William Joss
Willie (sometimes Bill in later years) Joss was a founder member of the Communist Party, born in 1879 in Scotland.
He was won to Marxian socialism, especially on economics, by hearing William Gee speak in Glasgow, duringthe South African Boer War.
Around 1920, the Edinburgh committee of the National Council of Labour Colleges (NCLC) voted to nominate Joss as a candidate for a senior vacant position within the organisation. But the NCLC general secretary, J P M Millar, was intent on restricting the number of Communists working for the body and sought to overturn this decision, accusing an activist who was then a member of the Communist Party of packing the meeting. In the final analysis Joss lost out on the job but, unlike many who were active in the NCLC, he stayed with the movement all his life.

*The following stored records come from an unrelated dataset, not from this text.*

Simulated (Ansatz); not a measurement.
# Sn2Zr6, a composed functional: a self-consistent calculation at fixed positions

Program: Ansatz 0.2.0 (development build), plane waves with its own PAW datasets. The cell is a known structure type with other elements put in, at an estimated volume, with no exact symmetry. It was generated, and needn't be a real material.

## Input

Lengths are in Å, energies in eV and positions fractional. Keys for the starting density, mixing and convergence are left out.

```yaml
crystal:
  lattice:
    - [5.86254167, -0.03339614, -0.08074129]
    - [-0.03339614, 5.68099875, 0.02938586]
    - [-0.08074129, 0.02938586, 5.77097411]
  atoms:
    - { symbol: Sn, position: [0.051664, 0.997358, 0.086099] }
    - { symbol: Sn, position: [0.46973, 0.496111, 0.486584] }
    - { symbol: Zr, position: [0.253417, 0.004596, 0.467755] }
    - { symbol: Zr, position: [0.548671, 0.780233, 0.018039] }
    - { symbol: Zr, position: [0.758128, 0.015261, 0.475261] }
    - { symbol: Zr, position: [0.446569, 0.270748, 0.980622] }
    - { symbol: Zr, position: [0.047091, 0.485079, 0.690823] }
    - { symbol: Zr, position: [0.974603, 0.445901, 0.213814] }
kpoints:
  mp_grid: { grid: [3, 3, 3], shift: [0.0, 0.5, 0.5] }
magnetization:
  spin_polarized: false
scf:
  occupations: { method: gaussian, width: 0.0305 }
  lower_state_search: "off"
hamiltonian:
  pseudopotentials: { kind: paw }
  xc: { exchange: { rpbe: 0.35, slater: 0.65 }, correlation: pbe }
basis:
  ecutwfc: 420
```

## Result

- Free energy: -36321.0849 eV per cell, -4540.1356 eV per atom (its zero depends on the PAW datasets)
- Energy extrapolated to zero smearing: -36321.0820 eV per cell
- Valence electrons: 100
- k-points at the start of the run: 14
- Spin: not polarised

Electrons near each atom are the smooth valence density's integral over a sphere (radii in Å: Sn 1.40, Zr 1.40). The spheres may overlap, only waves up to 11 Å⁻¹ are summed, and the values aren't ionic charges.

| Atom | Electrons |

His interest in pedagogy was not abated by this experience. In 1922, he wrote for “Communist Review” on the developments in working class education in Russia. The following year, he was writing on British agriculture for the Review.
In 1923, he made a three-month tour of the Party’s districts, during the course of which he noted a falling away of veteran pre-war propagandist Marxists, who found the new methods of work designed to aim for the building of a mass party difficult to apply. Also he noted a general but small loss of intellectual types, unable to cope with the hardness and regularity of the political work. New members now tended to be young uneducated militants of a tough disposition but who were deeply connected to the real labour movement.
Thus an early supporter of `Bolshevisation’, by 1929, Joss was one of those on the Central Committee most willing to accept the Comintern’s criticism of the British Party’s sluggish response to `Class Against Class”.
In the early 1930s, he ran the Workers’ Bookshop in 258 High Street, Glasgow.
For many years, Joss was the Party’s Marxist Education Organiser in Scotland, in which capacity he spoke at probably every single branch in all of Scotland several times over.
He was also the Treasurer of the Scottish Communist Party, at least in 1954, possibly earlier.
In 1959, Willie Joss’ 80th birthday saw the Scottish Party successfully plan to win 80 new members in his birthday week to present to him at a social evening!